BB pulls out of risky foreign ventures
Bangladesh Bank (BB) has pulled its foreign currency investment out of different risky ventures in the face of a financial crisis in the US and some other parts of the world.
A high-profile forex investment committee of the central bank monitors the situation every day and, accordingly, changes the investment pattern with its foreign currency, said a senior official of the BB.
Apparently alarmed by the snowballing crisis, the committee headed by a deputy governor of the BB started monitoring the situation on a daily basis instead of every 15 days.

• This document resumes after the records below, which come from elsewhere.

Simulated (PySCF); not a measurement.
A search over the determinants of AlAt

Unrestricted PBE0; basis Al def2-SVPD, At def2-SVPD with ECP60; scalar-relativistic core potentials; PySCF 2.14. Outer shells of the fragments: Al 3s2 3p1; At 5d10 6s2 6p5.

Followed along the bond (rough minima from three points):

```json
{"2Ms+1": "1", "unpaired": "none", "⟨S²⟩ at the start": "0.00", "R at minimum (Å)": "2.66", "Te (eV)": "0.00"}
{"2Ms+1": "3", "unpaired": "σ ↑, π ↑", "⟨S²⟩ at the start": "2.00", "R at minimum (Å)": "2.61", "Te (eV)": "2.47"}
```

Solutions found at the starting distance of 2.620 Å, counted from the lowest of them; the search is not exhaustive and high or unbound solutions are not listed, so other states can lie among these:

But a senior World Bank (WB) economist thinks Bangladesh should not be panicked by the economic fallout from the US credit crisis.
Zahid Hussain, a senior economist for the multilateral lending agency's Dhaka office, said the crisis would help Bangladesh benefit from a falling oil price that went down under $100 a barrel from $140 a couple of weeks ago.
The central bank's forex investment is estimated at around $5 billion, Yasin Ali, executive director of BB, told The Daily Star. "There is no risk as the investment has been made cautiously."
“We have already withdrawn investments from a few institutions affected by the US recession,” Ali said. The BB has investments in some institutions such as Wachovia Corp and a few mortgage companies in the US.
The BB also has an investment worth $5 million in Bear Stearns that was purchased by JP Morgan, another central official said, adding that it has no investment in badly-affected Lehman Brothers.
Zahid Hussain of WB said Bangladesh does not need to worry too much about the financial crisis in the US.
“I don't see any major impact on Bangladesh's economy,” Hussain said.
Even he finds some benefits for Bangladesh from the US meltdown.
“Bangladesh is already benefiting from a significant reduction in oil prices."
The price of oil that reached over $140 a barrel, now has come down to around $100 because of sluggish demand in the US, the largest economy in the world.
Bangladesh is saved, at least temporarily, from losses for financing pricey oil, he added.
Hussain rules out any negative impact on Bangladesh's exports as the country sells mainly low-end basic products to the US market. Most of Bangladesh's remittances come from the Middle East countries that are not affected by the US turmoil, he added.
“As far as I know the BB does not invest in risky ventures such as Lehman Brothers. BB invests in zero-risk US government treasury bonds,” Hussain noted.
But he said he was not aware of whether any private commercial bank had invested in any problem-ridden US venture.
Yasin Ali of BB said local commercial banks have no risks of loss as transactions for forward booking are made under strict scrutinisation of the regulator. There is little demand for hedging at the moment as prices of oil and other commodities are falling down, he said.
Although the US economy is sliding, its currency is becoming stronger than the euro and the pound sterling, BB officials said.
The central bank has invested 45 percent of its forex holdings in the US dollar, which was 26 percent a couple of months ago, another BB official said, asking not to be named.
However, the WB economist urged the BB and Bangladesh embassies in different countries to stay vigilant although the current US crisis is not as severe as it was in the 1930s, as so many safeguard measures have been taken to absorb shocks.
The current financial turmoil is rooted in the subprime crisis. During boom years, mortgage brokers enticed by the lure of big commissions, talked buyers with poor credit into accepting housing mortgages with little or no down payment and without credit checks.
Banks and financial institutions often repackaged debts with other high-risk debts and sold them to worldwide investors creating financial instruments called CDOs or collateralised debt obligations. The serious subprime mortgage crisis began in June 2007 when two Bear Stearns hedge funds collapsed.
The Federal Reserve Bank and European Central Bank have already pumped $100 billion in liquidity into the system that calmed the market for a short period.